Sound
Birds–of–paradise may be known for their variety of appearance, but they are equally impressive for the diversity of their sounds. Males use their voices to broadcast their location and entice distant females to come and look. When females approach, males turn on the visuals, which often come with their own more intimate sounds.
Sound: and the Birds-of-Paradise
We think of Birds-of-Paradise as these visual, visually amazing creatures, but they use sounds.
It’s a jungle out there. When most people think of Birds-of-Paradise or look at pictures of them or video, they’re not thinking about them as being interesting acoustically.
But yet, when you step back and you bother to pay attention to sounds of Birds-of-Paradise, you realize that the kinds of sounds that the males make in courtship, or prior to courtship, are nearly as phenomenal as the way that they look and behave.

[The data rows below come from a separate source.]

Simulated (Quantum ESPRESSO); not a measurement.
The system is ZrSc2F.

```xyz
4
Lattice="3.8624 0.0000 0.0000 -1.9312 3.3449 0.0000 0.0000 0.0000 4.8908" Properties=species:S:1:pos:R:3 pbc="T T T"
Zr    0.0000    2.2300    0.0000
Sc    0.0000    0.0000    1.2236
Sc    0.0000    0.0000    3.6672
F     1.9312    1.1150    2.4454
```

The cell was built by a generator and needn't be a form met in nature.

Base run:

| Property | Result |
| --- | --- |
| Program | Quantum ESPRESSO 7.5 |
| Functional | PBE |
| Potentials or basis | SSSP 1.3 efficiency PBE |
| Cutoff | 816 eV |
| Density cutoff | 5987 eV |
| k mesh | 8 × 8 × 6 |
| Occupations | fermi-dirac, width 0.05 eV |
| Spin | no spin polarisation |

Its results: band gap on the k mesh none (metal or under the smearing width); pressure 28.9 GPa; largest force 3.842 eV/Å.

This usually is something that begins as a long-distance way of attracting females to the display site, so males have a vocalization – I always think of it as their primary vocalization or their main territorial vocalization or their main advertisement vocalization.
And that’s the one that we use even as researchers or scientists or birders to locate them.
It’s the most conspicuous thing that they do, and that’s by design.
That’s how the females find them as well.
Then in the process of courtship display, there’s a whole range of other sounds that are also given but they’re much less conspicuous, much less commonly heard by us.
Sometimes these are the same sounds but much more commonly they’re not, they’re a totally different set.
Just like all thirty-nine species look distinct, they do all sound distinct.
Now some of the ones that are more closely related that also look more similar, they also sound more similar.
But when you find two species that look extremely different, like a lot of Birds-of-Paradise do from one another, they actually sound as extremely different as they look.
Even though there’s a huge amount of diversity in the types of sounds Birds-of-Paradise make, I would say most people still think of them as being these more crow-like “caw caw caw” kind of sounds. And no doubt, a lot of species do make a plain, not-that-interesting, sounding kind of crow-like, squawk. Parotia’s do that, a handful of other things do that.
But, that being said, the ones that do have interesting sounds, they sound nothing at all like even a bird.
In fact, many of them don’t even sound like things made by a living organism. They sound like a sound that would be from a human machine.
Several good examples come to my mind as being the classic or the best examples of those extreme sounds of Birds-of-Paradise.
The Brown Sicklebill, in particular, makes this very non-bird-like machine gun sound.
Another one of the greatest sounds, is the male King-of-Saxony.
It gives this very unnatural sound that’s just unlike anything you’ve heard before, certainly coming out of the mouth of a bird.
Then there are a number of species that are kind of reminiscent of a bird-like sound.
Some of these would be the Curl-crested Manucode, which in my mind often sounds a little bit like a UFO landing.
And then things like the Magnificent Riflebird, which has a nice musical quality to it. Even though it’s called the riflebird, it doesn’t sound like a gun.
A handful of species have very conspicuous non-vocal sounds that they make, usually in the context of close proximity display to a female.
The best examples of that are the riflebirds.
All three species, when they lift up their wings and they’re moving them back and forth, and the males are usually hiding their head behind their wing.
All three of them have this sound that sounds like some kind of rustling fabric or paper.
Swoosh, swoosh, back and forth, that moves with the wings and that’s actually being produced by the wings themselves, that’s not a vocal sound.
The Superb Bird-of-Paradise is another really great example where during the main display there’s this snapping sound.
He’s doing something with his wings and it looks like with his tail where he’s moving them out quickly, creating like a whip-like “snap”.
I think the thing that I find the most intriguing or interesting about sounds of Bird-of-Paradise is that for literally centuries, people have been so focused on the way that they look, and that’s obviously for good reason – they’re pretty awesome, pretty extraordinary.
But sound is just another extreme thing, just like the colors and the behaviors, in that they’ve evolved as much diversity in the way that they use sound for courtship and for attracting females, as any other kind of ornament that Birds-of-Paradise have. And that’s what really makes the sound special in Birds-of-Paradise.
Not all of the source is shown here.